Fresh Adani Revelations that Hint at Regulator SEBI Inaction Could Hurt India’s FATF Credibility

A review by the global money laundering and terrorist financing watchdog is underway and an impression that regulators are ignorant or unwilling to act on charges of illegal money flows could be detrimental to India’s credibility.

New Delhi: The Financial Action Task Force (FATF) review of India currently underway is likely to take a dim view of signals emanating from the kid glove treatment meted out to the Adani group by various investigative agencies and market watchdog, the Securities and Exchange Board of India (SEBI).

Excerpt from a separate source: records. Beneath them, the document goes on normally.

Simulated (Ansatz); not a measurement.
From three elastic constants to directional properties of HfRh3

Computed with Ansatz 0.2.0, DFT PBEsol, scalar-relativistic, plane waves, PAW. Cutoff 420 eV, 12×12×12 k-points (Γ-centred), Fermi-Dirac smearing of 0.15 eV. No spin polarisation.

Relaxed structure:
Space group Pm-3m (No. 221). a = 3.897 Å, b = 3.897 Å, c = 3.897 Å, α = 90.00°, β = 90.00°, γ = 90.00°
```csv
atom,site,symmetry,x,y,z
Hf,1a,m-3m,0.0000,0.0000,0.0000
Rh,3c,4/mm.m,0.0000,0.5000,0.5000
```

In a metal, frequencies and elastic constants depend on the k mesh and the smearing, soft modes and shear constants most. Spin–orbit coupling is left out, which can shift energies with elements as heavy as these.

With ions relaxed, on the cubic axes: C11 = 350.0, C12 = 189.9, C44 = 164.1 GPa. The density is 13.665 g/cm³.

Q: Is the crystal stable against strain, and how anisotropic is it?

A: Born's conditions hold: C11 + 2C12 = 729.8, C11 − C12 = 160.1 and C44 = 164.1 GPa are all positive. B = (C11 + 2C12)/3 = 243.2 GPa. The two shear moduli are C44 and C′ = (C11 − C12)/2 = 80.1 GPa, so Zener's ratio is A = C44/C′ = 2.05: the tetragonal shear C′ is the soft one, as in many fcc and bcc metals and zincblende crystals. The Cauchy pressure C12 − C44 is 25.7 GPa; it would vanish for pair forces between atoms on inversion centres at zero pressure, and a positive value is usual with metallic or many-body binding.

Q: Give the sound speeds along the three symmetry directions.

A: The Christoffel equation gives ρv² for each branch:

An inability or unwillingness to get to the bottom of serious charges of round tripping or the flow of money from and to tax havens allegedly around India’s largest and fastest growing conglomerate could have a series of unintended consequences.

One consequence could be a shadow on India’s integrity as a responsible system having institutional heft to know about, and prevent, illegal flows of money across its borders.

The FATF is the global money laundering and terrorist financing watchdog. According to its own definition, it “sets international standards that aim to prevent these illegal activities and the harm they cause to society”. North Korea, Iran and Myanmar are currently on the FATF black list. It was only in October 2022 that Pakistan after four years of finding itself on the grey list and facing serious financial strictures, could manage to make its way off the list.

Last month, SEBI told the Supreme Court that in the matter of the alleged stock price manipulation in the Adani group, at least one investigation was contingent on receiving crucial data from overseas, pending which it cannot go ahead.

Such a submission will hurt India’s case as this is a direct violation of Outcome number two of the FATF guidelines.

By telling the court that it is awaiting information from overseas, SEBI is essentially admitting that a robust international cooperation is lacking, which is what Outcome 2 is all about.

Also read: To Legalise Power Project Given to Adani Without Tender, Sri Lanka Wants it Turned Into Govt-to-Govt Deal

The FATF review by the UN body follows 40 recommendations and 11 outcomes while doing a country review. The recommendations are in the nature of robust laws, rules and regulations being in place and the outcome is about the effectiveness of implementing these laws.

Officials who are familiar with the workings of the FATF told The Wire, “It is incumbent on the country to get the information it is asking for because if we are unable to get the information, it means our request was not as per the law or was lacking in some way. The FATF looks at the broader prospective of international cooperation as well as robust domestic coordination. Our ratings are likely to fall on the domestic front as well. Weak coordination between various law enforcement agencies is the reason why no case has been registered against the Adani group by any federal or state agency.”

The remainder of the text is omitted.